Cross-posted from The American Complaint Department
In another attempt to show that Kim Jong-un is bigger than the children’s pajamas that he wears, North Korea announced today that it was considering the armistice that ended the Korean war in 1953 nullified. This comes on the heals of a threat to launch a preemptive nuclear strike against the United States. This follows a pattern that North Korea has set over the years of escalating threats; however, the inclusion of a nuclear strike on the U.S. is a new, albeit not very realistic, threat. It’s time for the rest of the world, including China, to put North Korea in its place.
North and South Korea have technically still been at war for the last 50 years. The armistice was simply an agreement to end the fighting. The nullification of the armistice means that either side could resume combat at any time. Along with the nullification, the North shut down the phone line that served as a direct line of communication between the two countries. The question is whether or not North Korea is gearing up to resume a war that claimed over 2.8 million lives, including 36,500 U.S. troops.
It is entirely possible that this is just another bluff meant to intimidate the world and get countries to ease the newest sanctions placed on North Korea. However, these kinds of threats must be taken very seriously, even if it is likely that it is a bluff. I don’t think it’s likely that any new sanctions will be successful in persuading the North to cut back on the rhetoric. I believe that it will take action by China to convince Kim Jong-un and his toadies to shut up and calm down.

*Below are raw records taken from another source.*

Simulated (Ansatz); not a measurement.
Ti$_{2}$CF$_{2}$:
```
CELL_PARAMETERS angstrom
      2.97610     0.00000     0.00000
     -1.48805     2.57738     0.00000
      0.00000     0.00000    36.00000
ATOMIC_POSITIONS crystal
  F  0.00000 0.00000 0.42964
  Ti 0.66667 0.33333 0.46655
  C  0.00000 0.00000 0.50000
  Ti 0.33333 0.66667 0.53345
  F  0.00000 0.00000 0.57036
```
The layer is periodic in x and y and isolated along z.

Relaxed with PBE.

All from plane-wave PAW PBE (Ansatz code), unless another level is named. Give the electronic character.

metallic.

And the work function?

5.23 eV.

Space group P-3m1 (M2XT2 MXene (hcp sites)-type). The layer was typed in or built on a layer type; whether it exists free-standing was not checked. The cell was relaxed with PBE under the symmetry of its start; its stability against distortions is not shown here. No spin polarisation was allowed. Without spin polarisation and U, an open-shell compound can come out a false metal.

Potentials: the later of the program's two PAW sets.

China is the only world power aligned with North Korea. Recent reports have suggested that even China is getting tired of the constant threats and refusal to accept a rollback of their nuclear program. The continued escalation of threats and any renewed military action against South Korea should prompt China to step in and pull North Korea’s leash. They must make it clear that they will not allow North Korea to act like an angry child constantly threatening, or following through with their threats, to attack others. The resulting backlash of instability in the region is just one of the potential side effects of North Korea and Kim Jong-un’s “little man syndrome.” If China continues to support North Korea and ignore or sidestep the sanctions placed on the country, the relations between China and other nations will begin to suffer. This would lead to negative impacts on the Chinese economy.
To avoid this, China must step in and act as a responsible world power. The world is tiring of North Korean threats and rhetoric – regardless of the fact that many of the threats are unrealistic at this time. Eventually, other world powers will begin to step in themselves. However, I don’t expect other nations, particularly the United States, to respond with a very light hand if provoked.